Learning to resist

Basia Jaworska’s family tale of WWII resistance, and why it’s important today

Basia Jaworska will share her exploration into both of her parents wartime experiences during WWII in Poland. — Courtesy Olivia Larson

Teresa (Pekacka) Jaworska woke at dawn on Sept. 1, 1939, to a tapping on her bedroom window in the town of Bialobrzegi, Poland, 35 miles south of Warsaw.

“Her cousin was waking her up to tell her that the German Army had invaded Poland

that night,” Basia Jaworska Silva, Teresa’s daughter, said last week at her Vineyard Haven home.

The tapping on her window changed the life of the 15-year-old Polish schoolgirl forever, and in unimagined ways, as it did the larger world of which she knew little. Within days, Bialobrzegi (current population 7,300) was under the Nazi boot, where it would remain, chafing and resistant, for nearly a decade. That resistance, implacable and continuous, practiced by a schoolgirl and her nation, has been a source of wonder and witness to Ms. Jaworska for most of her adult life.
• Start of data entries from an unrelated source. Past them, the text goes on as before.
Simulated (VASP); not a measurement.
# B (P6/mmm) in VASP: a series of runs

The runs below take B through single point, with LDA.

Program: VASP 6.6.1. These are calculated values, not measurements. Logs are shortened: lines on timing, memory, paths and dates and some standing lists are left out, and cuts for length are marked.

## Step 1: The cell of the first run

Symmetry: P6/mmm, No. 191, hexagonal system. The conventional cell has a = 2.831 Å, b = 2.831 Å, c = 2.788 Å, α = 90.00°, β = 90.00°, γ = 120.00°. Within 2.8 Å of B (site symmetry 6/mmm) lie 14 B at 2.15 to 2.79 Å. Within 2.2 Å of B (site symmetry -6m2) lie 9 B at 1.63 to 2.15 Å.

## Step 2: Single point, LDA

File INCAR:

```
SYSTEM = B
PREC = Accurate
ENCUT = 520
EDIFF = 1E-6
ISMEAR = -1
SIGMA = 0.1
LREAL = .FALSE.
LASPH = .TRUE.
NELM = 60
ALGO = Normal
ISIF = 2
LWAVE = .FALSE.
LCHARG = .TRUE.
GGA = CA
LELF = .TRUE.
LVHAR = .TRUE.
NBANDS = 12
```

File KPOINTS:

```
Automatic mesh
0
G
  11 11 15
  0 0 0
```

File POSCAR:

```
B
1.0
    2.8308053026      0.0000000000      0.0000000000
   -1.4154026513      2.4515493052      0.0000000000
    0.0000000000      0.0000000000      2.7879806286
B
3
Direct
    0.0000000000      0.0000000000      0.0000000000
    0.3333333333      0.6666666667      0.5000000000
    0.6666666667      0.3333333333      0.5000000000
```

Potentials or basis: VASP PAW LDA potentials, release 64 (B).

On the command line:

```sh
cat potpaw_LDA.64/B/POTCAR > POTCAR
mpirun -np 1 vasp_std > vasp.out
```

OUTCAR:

“Schools were closed; everything was taken from the people. The Nazis saw them as slave labor to fuel the war machine,” Ms. Silva said.

The most brutish of German and Polish nationals ran everyday life and fueled resistance. “My mother told me about a day she was walking behind one of the town’s most notorious abusers,” Ms. Silva said.

“I looked at his broad flat back, and wanted to plunge a knife in it,” Teresa would tell her daughter.

Teresa instead did something else. At 18, she slipped out of her town and went to Warsaw, found the resistance, and took the oath. She spent the rest of the war ferrying messages and weapons around the city, and nursing wounded resistance fighters. “They trained her as a nurse, and she learned her way around the city, delivering messages and guns,” Ms. Silva said.

Teresa Jaworska is 93 now, and resides at the Windemere Nursing and Rehabilitation Center in Oak Bluffs. The fog of time often obscures her memories, but lifts now and then to provide details of a remarkable life as a teenage resistance fighter, a prisoner of war, and a woman without a country, whose diaspora eventually landed her in America more than a decade after the tapping on her bedroom window.

Ms. Silva has spoken with her mom and her dad countless times over the decades about their experiences, and what compelled them to take extraordinarily dangerous actions in the name of principle. She has interviewed others who were on the World War II Polish scene, researched Poland’s history, and knows why her mom was willing to risk death by sniper fire, battle, and Nazi checkpoints in Warsaw for years. She also knows why her dad, when freed from a Soviet Siberian gulag, joined a Polish army unit that fought and helped beat the Nazis in Italy, clearing the way for Allied forces to apply the vise that ultimately choked the Nazis.

Teresa and Zbigniew Jaworska met after the war in England, where both had enrolled in college. They settled in New Jersey, raised four children, and in 1997 joined their daughter Basia on this Island. Mr. Jaworska died in 2007.

Basia Silva was the anointed storykeeper in the family. No wonder, then, that she was attracted to Maynard Silva, the Island’s preeminent bluesman and storyteller, to whom she was married before Mr. Silva’s death in 2008.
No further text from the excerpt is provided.